Show HN: OneCLI – Vault for AI Agents in Rust

https://github.com/onecli/onecli
137•guyb3•13h ago•40 comments

Show HN: Axe – A 12MB binary that replaces your AI framework

https://github.com/jrswab/axe
169•jrswab•15h ago•100 comments

Forcing Flash Attention onto a TPU and Learning the Hard Way

https://archerzhang.me/forcing-flash-attention-onto-a-tpu
53•azhng•5d ago•13 comments

Converge (YC S23) Is Hiring a Founding Platform Engineer (NYC, Onsite)

https://www.runconverge.com/careers/founding-platform-engineer
1•thomashlvt•12h ago

Long overlooked as crucial to life, fungi start to get their due

https://e360.yale.edu/features/fungi-kingdom
113•speckx•16h ago•37 comments
Open in hackernews

OpenEoX to Standardize End-of-Life (EOL) and End-of-Support (EOS) Information

https://openeox.org/
31•feldrim•10mo ago

Comments

feldrim•10mo ago
An SBOM-like approach to EOL/EOS issues is on the way.
rollcat•10mo ago
I think the only large projects that presently take SBOMs seriously are Nix, Guix, and Go (non-cgo). Bootstrapping is non-trivial, but at least builds are reproducible and can be compared against existing binaries.

"Oh, just write plain C". Which compiler do you mean? GCC? LLVM/clang? On top of what OS/kernel? What firmware? Etc.

Arnavion•10mo ago
Some distros packaging Rust software (OpenSUSE at least) also transparently set up CARGO=cargo-audit to get embedded SBOMs.
wallrat•10mo ago
How does this relate to the OWASP/Ecma Common Lifecycle Enumeration Specification (https://tc54.org/cle/)?
wpollock•10mo ago
In my experience, many software projects become abandoned and no notice is given. I don't see how this standard helps in such cases.
repelsteeltje•10mo ago
I think it will take a while for people to realize this effort looked great, but wasn't the right approach. Or no silver bullet, at least.

The presentation with a simple diagram that combines this data with an sbom to yield "information" gives me navel gazing vibes of UML being the future of coding.

Just as architecture didn't equate to well designed and maintainable software, I fear this initiative won't fix horribly outdated and vulnerable deployments. Software life cycle, deprecation, abandonment, supply chains are mostly a process problem, standards and technology won't fix that.

Arnavion•10mo ago
It doesn't force someone who already wasn't checking their dependencies for CVEs / maintained-ness to start doing that. It does make someone who *was* doing that be able to show they're doing that in some standard way.

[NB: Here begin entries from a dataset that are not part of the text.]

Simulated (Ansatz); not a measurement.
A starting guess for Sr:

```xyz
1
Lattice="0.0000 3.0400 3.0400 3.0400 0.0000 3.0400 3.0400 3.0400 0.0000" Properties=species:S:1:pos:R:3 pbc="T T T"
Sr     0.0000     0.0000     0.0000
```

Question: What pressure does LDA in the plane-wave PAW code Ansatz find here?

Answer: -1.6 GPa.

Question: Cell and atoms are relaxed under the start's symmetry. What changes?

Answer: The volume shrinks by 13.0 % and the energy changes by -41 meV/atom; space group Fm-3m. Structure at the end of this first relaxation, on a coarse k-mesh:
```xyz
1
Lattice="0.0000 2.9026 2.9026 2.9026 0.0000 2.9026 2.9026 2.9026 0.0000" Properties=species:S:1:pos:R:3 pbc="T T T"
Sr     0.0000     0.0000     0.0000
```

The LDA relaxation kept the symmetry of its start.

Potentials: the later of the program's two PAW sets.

In other words it doesn't force you to add an SBOM + EOX checker step to your CI pipeline. But if your compliance auditor wants you to check your dependencies, adding such a standardized step makes it easier to satisfy the auditor.

repelsteeltje•10mo ago
I'm basing this mostly off first hand and anecdotal evidence - but through the years I've found that the major contribution of audits lies in having to think about the checkboxes every now and then. And what they mean in the context of my organization or project.

Rarely have I found that compliance to the goals was an issue in themselves. Or that making changes to tick a checkbox correlated to material improvements.

That is to say that if this leads to more efficiency and makes it easier for compliance audits and such, I fear is stream lining the least impactful part of its goals.

hiatus•10mo ago
> Rarely have I found that compliance to the goals was an issue in themselves. Or that making changes to tick a checkbox correlated to material improvements.

I am confused when I hear people say stuff like this. I guess if you turn on a tool and never look at it again, it won't result in material improvements. But complying with regulations or a particular compliance regime should _absolutely_ result in at least _some_ material improvement to your security posture. Like you can implement segregation of duties just as a checkbox, or use the requirement to revisit the way you gate changes to production, as just one example.

repelsteeltje•10mo ago
It depends on where you're coming from. Your code base, that is.

If it's already outstanding, you spend a lot of time revalidating what you already know and it's often a noisy process with many false positives.

If it's in a horrible state, however, the regulation often leaves a lot of wiggle room where you do some work to achieve, say, PCI compliance and then spend a lot of time arguing why this and that don't apply in your specific case.

So admitted, the is probably some improvement in the latter case but it's hardly proportional.

So IMHO, it doesn't help those of good will & expertise and does too little for the negligent. It adds noise and in the end quality still depends on factors other than compliance and certification.

T3OU-736•10mo ago
Htm. So, how does this compare, and/or is different from https://endoflife.date?
Arnavion•10mo ago
The standard is for software to report its own EOL / EOS status. The website you linked is the opposite direction - it's aggregating that status for a certain set of software.
T3OU-736•10mo ago
Aha. Very good point. SW self-reporting requires buy-in, though, which seems like a pretty high barrier.

I am very much hoping the effort succeeds, but I am also mindful of the fact that the site to which I have linked is more successful by virtue of having better coverage.

captn3m0•10mo ago
We (endoflife.date) are also excited about OpenEoX.
mud_dauber•10mo ago
JEDEC has long maintained an EOL/EOS standard for semiconductors. This was a big part of a previous PM gig. Sounds boring, and it was. But having a process kept us out of serious hot water.
Hackbraten•10mo ago
That EoX logo though.

Every organization or committee that designs a logo should be legally required to have at least one teenager on the board to prevent accidental goatse or other inadvertent blunders.

genter•10mo ago
Goatse has been around long enough that the teenagers are now in their thirties.